Hacker News new | ask | show | jobs
by daniel-levin 1299 days ago
Neat! This is the direction I’d hoped to see gvisor go in. What’s the reasoning for building from scratch and not piggybacking off gvisor?
1 comments

We certainly looked into gVisor and Firecracker when we started this project a few years ago. These systems use KVM and gVisor in particular uses the Model Specific Registers (MSRs) to intercept system calls before forwarding them to the host kernel. Intercepting syscalls this way has less overhead than ptrace and we would have complete control over the system environment. I think it's a good approach and worth exploring more, but ultimately the deal breaker was that KVM requires root privileges to run and it wouldn't run on our already-virtualized dev machines. We also wanted to allow the guest program to interact with the host's file system. So, we went with good ol' ptrace. Last I checked gVisor also has a ptrace backend, but it wasn't very far along at the time. When going the ptrace route, there is less reason to depend on another project. Another reason of course is that we'd be beholden to a Google project. ;)
I thought it was very cool how gVisor is multi-backend (their “sentry” implemented vie either ptrace or kvm), which is pretty unusual with instrumentation tools.

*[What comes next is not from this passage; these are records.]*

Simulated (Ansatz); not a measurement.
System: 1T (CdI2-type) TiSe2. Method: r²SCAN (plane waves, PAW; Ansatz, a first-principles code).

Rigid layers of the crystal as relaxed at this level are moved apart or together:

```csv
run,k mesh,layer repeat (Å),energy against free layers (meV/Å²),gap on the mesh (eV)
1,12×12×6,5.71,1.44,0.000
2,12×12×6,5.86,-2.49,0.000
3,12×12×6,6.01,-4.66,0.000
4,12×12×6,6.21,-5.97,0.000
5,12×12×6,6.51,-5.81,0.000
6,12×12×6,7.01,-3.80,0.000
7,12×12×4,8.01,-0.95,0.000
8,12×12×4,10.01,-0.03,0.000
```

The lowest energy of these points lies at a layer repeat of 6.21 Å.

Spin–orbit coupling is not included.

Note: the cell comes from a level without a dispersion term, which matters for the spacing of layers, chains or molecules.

We could maybe have shared this logic to intercept syscalls and redirect them to user space code serving as the kernel. That is, we could have shared the Reverie layer. We saw ourselves as headed towards an in-guest binary instrumentation model (like rr’s syscall buffer). And so one factor is that Rust is a better fit than Go for injecting code into guest processes.

Regarding the actual gVisor user space kernel.. we could have started with that and forked it to start adding determinism features to that kernel. At first glance that would seem to save on implementation work, but “implement futexes deterministically” is a pretty different requirement than “implement futexes”, so it’s not clear how much savings could have been had.

We could still have a go at reusing their kvm setup to implement a Reverie backend. But there’s some impedance matching to do across the FFI there, with the Reverie API relying on Rusts async concurrency mode and Tokio. Hopefully we could cleanly manage separate thread pools for the go threads taking syscalls vs the Tokio thread pool hosting Reverie handler tasks. Or maybe it would be possible to reuse their solution without delivering each syscall to Go code.

> that KVM requires root privileges to run

It doesn't. It only requires privileges to access /dev/kvm

Oops, yes, you are correct and it's not too hard to get around that by adding the user to a group that has access. Still, nested virtualization isn't always enabled, which I think limits the number of places we can run.